I stumbled on this thread the other day, and it won’t leave my brain:

The short version: We struggle with cybersecurity because we don’t understand how our tech works, and that gap isn’t accidental. Big tech benefits when you know less.
Let’s break that down.
How we lost the plot
Years ago, I worked on a knowledge-capture project with a brilliant old-school hacker; the kind of person who could solder a motherboard and tell you why every chip was shaped the way it was.
His philosophy was simple: If you don’t understand how the parts work, you can’t tell when something’s wrong.
I’ve never soldered a motherboard, but I have cracked open a laptop, dusted out its guts, and swapped a battery, thanks to iFixit’s excellent tutorials.
They’re also leaders in the Right to Repair movement — the very idea that if you can’t fix it, you don’t really own it.
Somewhere along the way, the demand for profit slid into the spot where the right to ownership used to be. And the tech ecosystem has been warped around that trade-off ever since.
Locked out by design
I place a lot of blame on early Microsoft for teaching a whole generation that “if you break it, you’ll wipe your operating system.” That fear pushed people toward the idea that only professionals should touch the machinery.
At the same time, software became more of a closed garden than an open toolbox. Consider the humble Word document:
Want to insert a hyperlink? That’s on a secondary ribbon tab, because in when the software came out in 1983 we didn’t need hyperlinks.
Google Docs, decades newer, puts the link icon front-and-center.
This isn’t about convenience — it’s about control. WYSIWYG tools (WIZ-ee-wig; what you see is what you get) lowered the barrier to entry, but also quietly lowered the ceiling for what users could understand or change.
The trade-off: Easy to use = harder to understand = easier to exploit.
Why Big Tech likes it that way
Because (surprise!) it’s profitable. If you:
replace instead of repair,
upgrade instead of maintain,
subscribe instead of buy,
…Big Tech wins. The less ownership you have, the more revenue they get, and the less control you have over your options.
Move fast, break… trust
When you code or customize your own tools, you control your workflow.
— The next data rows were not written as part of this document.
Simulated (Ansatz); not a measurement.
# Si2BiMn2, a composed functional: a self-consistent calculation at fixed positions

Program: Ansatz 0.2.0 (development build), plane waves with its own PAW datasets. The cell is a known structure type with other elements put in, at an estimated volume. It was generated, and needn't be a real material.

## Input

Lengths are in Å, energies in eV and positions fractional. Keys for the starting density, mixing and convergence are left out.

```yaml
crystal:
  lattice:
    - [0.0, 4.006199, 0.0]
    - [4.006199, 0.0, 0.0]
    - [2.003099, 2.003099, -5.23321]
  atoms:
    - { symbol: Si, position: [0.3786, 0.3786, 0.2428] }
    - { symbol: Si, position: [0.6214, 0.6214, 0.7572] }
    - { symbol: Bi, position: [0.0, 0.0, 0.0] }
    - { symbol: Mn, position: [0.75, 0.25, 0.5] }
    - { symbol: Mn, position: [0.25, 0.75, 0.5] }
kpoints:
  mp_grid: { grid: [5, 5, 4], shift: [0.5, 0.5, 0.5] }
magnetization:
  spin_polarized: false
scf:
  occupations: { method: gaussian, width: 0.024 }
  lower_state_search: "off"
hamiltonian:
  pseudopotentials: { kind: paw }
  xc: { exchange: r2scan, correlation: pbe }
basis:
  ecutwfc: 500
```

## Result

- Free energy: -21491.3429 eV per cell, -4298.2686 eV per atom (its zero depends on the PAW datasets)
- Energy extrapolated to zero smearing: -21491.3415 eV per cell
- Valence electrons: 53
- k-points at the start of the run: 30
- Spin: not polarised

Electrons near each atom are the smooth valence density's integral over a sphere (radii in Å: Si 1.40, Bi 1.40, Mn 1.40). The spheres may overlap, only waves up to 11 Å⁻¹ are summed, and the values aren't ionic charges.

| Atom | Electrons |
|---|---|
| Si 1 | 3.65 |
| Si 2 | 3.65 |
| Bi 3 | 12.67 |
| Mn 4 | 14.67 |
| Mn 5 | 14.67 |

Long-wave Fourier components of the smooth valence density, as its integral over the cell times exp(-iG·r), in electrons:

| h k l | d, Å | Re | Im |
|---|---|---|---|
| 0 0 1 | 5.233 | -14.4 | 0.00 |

But that requires knowledge, and time, so the market pushes us toward speed over understanding.
The rise of AI is repeating the same mistake at scale. We’re handing creative control to tools whose guts we can’t see and weren’t meant to.
“Move fast and break things,” Facebook’s previous motto, really put a point on it. Funny how no one imagined the thing getting broken would be… us. Yet here we are.
The security problem no one talks about
Here’s where it hits cybersecurity: If you don’t know how something normally works, you can’t spot when it’s behaving strangely. For example:
Without knowing how a card reader functions, you can’t recognize a malicious attachment placed on top of it — here’s how to spot a credit-card skimmer.
Without understanding the basics of RFID, you can’t tell how to protect your RFID-enabled cards or badges — here’s a primer on how RFID works.
This isn’t about becoming an engineer. It’s about knowing enough to notice when something is “making a funny sound,” the same way you do with your car.
Cybersecurity starts with awareness and tech literacy is the foundation.
So what can you do? Be curious.
(Yes, we’re still big Ted Lasso fans here at the ’Tea.)
Everything you need to understand the basics of modern tech is out there:
The tech section of How Stuff Works is shockingly good.
Wikipedia remains one of the best first-stops for digestible explanations.
Before you buy a piece of tech — whether it’s software, a gadget, or anything under DRM — look up:
what it does,
what control you get,
and what control you give up.
And then teach someone else to be curious, too. Because knowledge is power (and what you don’t know goes straight to someone else’s bottom line).